Simple proof for the infinitude of surds

• Mar 5th 2009, 09:03 PM
Jhevon
Simple proof for the infinitude of surds
I am teaching a student proofs this semester. I came across a problem in the text that I cannot think of a simple solution for.

It is in the chapter on "Proof by Contradiction" (the text we are using, for those who are interested, is "Mathematical Proofs: A transition to advanced Mathematics" by Chartrand).

Anyway, here is the problem and here is my proof, which I am pretty sure is valid.

Result: Prove that there are infinitely many positive integers $n$ such that $\sqrt{n}$ is irrational.

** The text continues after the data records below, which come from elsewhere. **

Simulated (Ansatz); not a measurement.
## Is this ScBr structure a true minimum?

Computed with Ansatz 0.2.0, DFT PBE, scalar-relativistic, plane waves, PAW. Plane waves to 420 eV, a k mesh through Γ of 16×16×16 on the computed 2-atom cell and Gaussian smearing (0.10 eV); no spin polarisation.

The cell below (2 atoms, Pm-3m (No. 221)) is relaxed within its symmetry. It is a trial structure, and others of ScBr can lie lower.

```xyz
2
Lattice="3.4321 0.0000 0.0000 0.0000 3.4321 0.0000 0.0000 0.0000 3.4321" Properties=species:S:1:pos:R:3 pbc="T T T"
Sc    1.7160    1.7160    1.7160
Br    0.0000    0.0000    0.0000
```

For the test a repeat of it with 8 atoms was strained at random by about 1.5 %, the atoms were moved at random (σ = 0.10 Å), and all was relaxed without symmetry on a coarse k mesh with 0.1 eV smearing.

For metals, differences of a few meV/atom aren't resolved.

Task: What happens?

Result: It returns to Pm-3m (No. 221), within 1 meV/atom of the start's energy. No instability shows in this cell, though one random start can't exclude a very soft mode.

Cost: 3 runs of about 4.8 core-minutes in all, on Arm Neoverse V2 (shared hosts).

I will use the fact that if an integer is a perfect square, then it is equivalent to 0 mod 4 or 1 mod 4, as a lemma. (I would prove this separately, or better yet, ask the student to prove it.)

Proof:

Assume, to the contrary, that there are only finitely many integers $n$ such that $\sqrt{n}$ is irrational. Then, there is a largest such integer, call it $x$. By the above lemma, we have that $x \equiv 2 ~(\text{mod }4)$ or $x \equiv 3~( \text{mod }4)$. Say the former, then that means $x + 4 \equiv 2 ~(\text{mod }4)$ also, and so $\sqrt{x + 4}$ is irrational as well, since $x + 4$ is not a perfect square. But $x + 4 > x$, and so we have found a larger integer than our largest, a contradiction. Assuming $x \equiv 3 ~(\text{mod }4)$ yields a similar contradiction.

QED

So here's the thing: I know it's a famous result, but the book has not mentioned the lemma I used. And it is not something I think a person who is a beginner when it comes to proofs (and is also a novice when it comes to set theory and number theory) can come up with. I can't really think of any simple ways to prove it though. Do you guys know any easier way?

Thanks
• Mar 5th 2009, 09:12 PM
ThePerfectHacker
This is what Euclid would do. Say there are finitely many of them: $a_1,...,a_N$. So that $\sqrt{a_j}$ is rational. Then $a=a_1...a_N$ has property that $\sqrt{a}$ is rational. However, $a\not \in \{a_1,...,a_N\}$ because $a>a_j$. A contradiction!
• Mar 5th 2009, 09:50 PM
Jhevon
Quote:

Originally Posted by ThePerfectHacker
This is what Euclid would do. Say there are finitely many of them: $a_1,...,a_N$. So that $\sqrt{a_j}$ is rational. Then $a=a_1...a_N$ has property that $\sqrt{a}$ is rational. However, $a\not \in \{a_1,...,a_N\}$ because $a>a_j$. A contradiction!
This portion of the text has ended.